Developing for Intake

Intake has been designed with a plugable structure, to allow adding new data sources and other features as easily as possible. Here we demonstrate making a new plugin to read data from the GitHub API, using a small and handy package that already exists, pygithub. We will access only one particular part of the API, as a simple example.

The directory intake-github contains a full package to do the job. Let's investigate its contents by changing directory - the exact line you need next will vary depending on how you are running this notebook.

In [ ]:
cd intake-github/

The package layout

The contents are typical python package files:

In [ ]:
import os
cwd = os.getcwd()
for path, dirs, files in os.walk(cwd):
    for f in files:
        print(os.path.join(path, f)[len(cwd):])

The setup.py and meta.yaml are standard distutils and conda package information boilerplate, specifying dependencies and a little metadata. The LICENSE file is empty, but in general, all open-source projects should have an appropriate license. With this structure, one can install the package:

pip install .

or add the modifier -e to link rather than copy. In the following section, we will execute this command. It is also possible to use pip to install directly for a remote github repository.

You can create a distribution (in the dist/ folder), which could be uploaded to PyPI

python setup.py sdist

And finally, you can create a conda package, which could be uploaded to a channel on anaconda.org .

conda build conda

(all of these commands to be run in the intake-github directory)

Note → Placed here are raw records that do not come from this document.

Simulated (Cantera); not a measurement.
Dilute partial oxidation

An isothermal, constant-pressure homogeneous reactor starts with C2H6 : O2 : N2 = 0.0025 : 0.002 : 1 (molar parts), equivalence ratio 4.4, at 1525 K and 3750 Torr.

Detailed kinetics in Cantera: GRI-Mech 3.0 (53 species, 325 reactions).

Note that, once the package is installed via pip or conda, the package github_issues will become importable in your environment, and the driver defined below, "github_issues" will automatically be loaded into the Intake, registry, so that the function intake.open_github_issues gets created at import time.

The code

This example contains just one DataSource class, although it could have had several related source.

The source code has very little code: a subclass of DataSource with the following class-level attributes:

container = 'dataframe'
    version = '0.0.1'
    partition_access = False
    name = 'github_issues'

These name the new plugin, give it a version and an output data type (Pandas dataframe), and specify that the data will always be loaded in a single shot, without partitioning. Whether or not a dataframe is the right representation for this data is left for another discussion.

The only real logic is in the read function:

def _get_partition(self, _):
        from github import Github
        import pandas as pd
        gh = Github()
        repo = gh.get_repo('%s/%s' % (self.organization, self.repo))

        raw_data = repo.get_issues(**self.ghkwargs)
        data = {}
        for column in ['number', 'title', 'user', 'state', 'comments',
                            'created_at', 'updated_at', 'body']:
            # user is special case
            if column == 'user':
                data['user'] = [issue.user.login for issue in raw_data]
            else:
                data[column] = [getattr(issue, column) for issue in raw_data]

        return pd.DataFrame(data)

This code is typical of the kind of coercion of data that might be required for different sources. Since we do not attempt partitioning here, the read() method is guaranteed to do the right thing. The external module pygithub takes care of actually formatting the HTTP REST calls to the github API. We simply pass on keyword arguments, so if a catalog author would like more fine control over what is downloaded for any specific instance of this data source, they would have to read the pygithub and/or GitHub API documentation.

We can install the package with pip, or we could build the conda package and install that instead. To distribute the package, it could be uploaded to PyPI, to a user conda channel on anaconda.org, or added as a feedstock to conda-forge.

In [ ]:
# install with dependencies. This produces a lot of text output and can take a little while.
!pip install -e .

Since the class is in the top-level of the package, and the package name starts with intake_, it will be scanned when Intake is imported. Now the plugin automatically appears in the set of known plugins in the Intake registry, and an associated intake.open_github_issues function is created at import time.

In [ ]:
import intake
In [ ]:
'github_issues' in intake.registry

If this automatic behaviour is not desired, then either catalogs would need to reference the plugin module/location explicitly in the plugins: section, or the package would need to insert its class into the Intake registry when it is imported.

Now we can use our new plugin to load data.

In [ ]:
source = intake.open_github_issues('intake', 'intake')
In [ ]:
source.discover()
In [ ]:
out = source.read()
In [ ]:
# currently open issues and PRs in the Intake repo
# would it make sense to here to regard the issue number as the index?
out[['number', 'title', 'state']]

The point of doing this, is to enable data engineers to specify the driver in their catalogs or when distributing data packages with conda. Notice that in YAML form, our data source references the driver class in the source. If the package were not found on the system when such a catalog entry is loaded, an error would be raised. The second form also includes the optional plugins section. The plugins directory is a convenient place in which to maintain links to the various drivers.

In [ ]:
print(source.yaml())
In [ ]:
print(source.yaml(True))

Now there is a clear path for this particular type of data to be accessed by end-users, and authors of catalogs can use a spec like the one above to list particular data-sets in catalogs. If included in a conda data package, then the dependency (this intake-github package) can be automatically installed along with the catalog. If not using conda, users will find from the catalog spec that they need the github_issues python package and will have to install it themselves.

Summary

In a small amount of code, we have shown how to wrap a third-party data-loading package, to make it available to Intake as a plugin. The creation of the plugin enables inclusion of data-sets made from this kind of data possible in data catalogs. In this way, we build a uniform interface to access a wide variety of arbirtary data sources.